Scraping ASP.NET sites and Going to Next Page
Hi,
I have finished completing all the tutorials and was very keen to run my first scraping project. However I have hit a brick wall as the site (http://www.totaljobs.co.uk ) I am trying to scrape is an ASP.NET site and next button for next page uses aspx postback / javascript
Can someone please explain the steps I need to perform to go to the next page. I have read http://blog.screen-scraper.com/2008/06/04/scraping-aspnet-sites/ and other topics in the forum but I am still struggling.
The result page work fine when I pass ~#INDUSTRY#~ but the next page errors with Warning! Received a status code of: 500. Please help.
Here are the parameters on the result page
Keywords -
Industry- ~#INDUSTRY#~
Sort- 2
From- /JobSearch/AdvancedJobSearch.aspx
Here are the parameters on the next page
Keywords -
Industry- ~#INDUSTRY#~
Sort- 2
From- /JobSearch/AdvancedJobSearch.aspx
__EVENTTARGET - srpPager
__EVENTARGUMENT - 4 (this is the page number)
hdnSearchResults - BJF,A,C8y0E,G/J,ZAo,db2,gC7,hg2,Jvo-,GPO-,DVu-,B8F-,d,B etc--
__VIEWSTATE - /wEPDwUKMTk3MDU1OTM0Mg9kFgwCAg8WAh4JaW5uZXJodG1sZWQC etc---
advancedRefineSearch$txtKeywords
advancedRefineSearch$txtLocation
advancedRefineSearch$ddlRadius :5
advancedRefineSearch$ddlSalary: 1|0
advancedRefineSearch$ddlContractType :0
advancedRefineSearch$ddlIndustrySector :18
advancedRefineSearch$rblCompanyType : 0
ddlSort : 2
Job Sites
Hi
Im currently working on a project for a client, that is looking at scraping the site you mentioned in your response.
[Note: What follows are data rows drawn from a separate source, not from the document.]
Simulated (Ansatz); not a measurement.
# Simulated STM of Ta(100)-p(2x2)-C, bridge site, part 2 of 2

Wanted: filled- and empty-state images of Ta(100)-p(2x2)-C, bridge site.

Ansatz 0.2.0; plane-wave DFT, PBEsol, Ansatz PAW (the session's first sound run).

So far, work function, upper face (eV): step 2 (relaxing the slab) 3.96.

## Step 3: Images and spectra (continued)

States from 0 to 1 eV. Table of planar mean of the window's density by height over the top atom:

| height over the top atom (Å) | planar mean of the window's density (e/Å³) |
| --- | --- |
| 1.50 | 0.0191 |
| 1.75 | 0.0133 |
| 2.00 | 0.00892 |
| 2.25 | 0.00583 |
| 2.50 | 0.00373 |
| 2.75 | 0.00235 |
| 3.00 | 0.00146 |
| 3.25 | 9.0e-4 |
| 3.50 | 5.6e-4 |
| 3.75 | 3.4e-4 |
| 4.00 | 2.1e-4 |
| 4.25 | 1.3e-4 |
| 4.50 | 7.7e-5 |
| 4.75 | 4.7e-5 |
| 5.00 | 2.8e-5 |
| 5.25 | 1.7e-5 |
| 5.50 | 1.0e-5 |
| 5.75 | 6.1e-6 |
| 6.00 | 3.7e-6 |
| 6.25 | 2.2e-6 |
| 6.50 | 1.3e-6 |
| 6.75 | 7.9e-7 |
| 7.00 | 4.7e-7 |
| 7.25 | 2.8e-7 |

Have you been able to get this to work.
spwizard, Have a look at this
spwizard,
Have a look at this blog entry for more ideas on scraping .Net sites.
-Scott
The trick is to get your HTTP
The trick is to get your HTTP request to look exactly like the one your proxy captured. In .NET, the VIEWSTATE can be dynamic too, so you may need to scrape it and set with a variable too.